Mold, Mildew

Published on November 20th, 2012 | by Henri

3

Mold surrounds washer and dryer

Q.      Five years ago I purchased a condo in a converted factory built in 1899. In the master bedroom there is a “closet” where the washer/dryer are hooked up. The plumbing and electrical connections were installed there as part of the original conversion in the 1980s. I have full-sized electric front-loading washer and dryer units stacked in that “closet”.

After five years of use, there is mold growing all over the walls and ceiling in this closet. I have a ceiling fan in the bedroom which I run with the “closet” door open when in use, but it has not helped. I have had an electrician, an HVAC specialist, a plumber and an appliance installer look at this “closet” and the only suggestion they could make was to install a 30-foot long exhaust tube and run it out to the window during use – which would be inconvenient to say the least.

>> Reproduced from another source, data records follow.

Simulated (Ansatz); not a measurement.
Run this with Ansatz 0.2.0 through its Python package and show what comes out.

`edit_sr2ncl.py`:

The condo association is refusing to allow me to exhaust it through the exterior brick walls since the building is on the historic register – even though they have run exhausts through the brick for the furnaces which heat the units. Do I have to live with the mold? I am allergic to it and it is causing problems. My lawyer says there is not much chance of winning if I go against the condo association. Can you suggest anything to solve the problem? I may have to move but I love this condo.

A.      You should not – and must not –  have to live with mold. Considering the restrictions imposed by the condo association, I suggest that you have the washer/dryer units temporarily moved out of the infamous “closet.” Have the mold removed by washing the walls with a solution made of equal parts Clorox bleach and water. Do not rinse; let dry. Then paint with two coats of Zinsser’s Perma White – a paint guaranteed to resist mildew for five years.

Put the washer/dryer units back in and have a small fan (such as those used in computers) installed in one of the upper door frame corners of the closet; aim it to blow air toward the back of the closet behind the appliances and turn it on whenever you are using the appliances to move the moist air out of the closet. If your condo gets too humid, open a window for a few minutes in winter (I assume you have air conditioning in summer).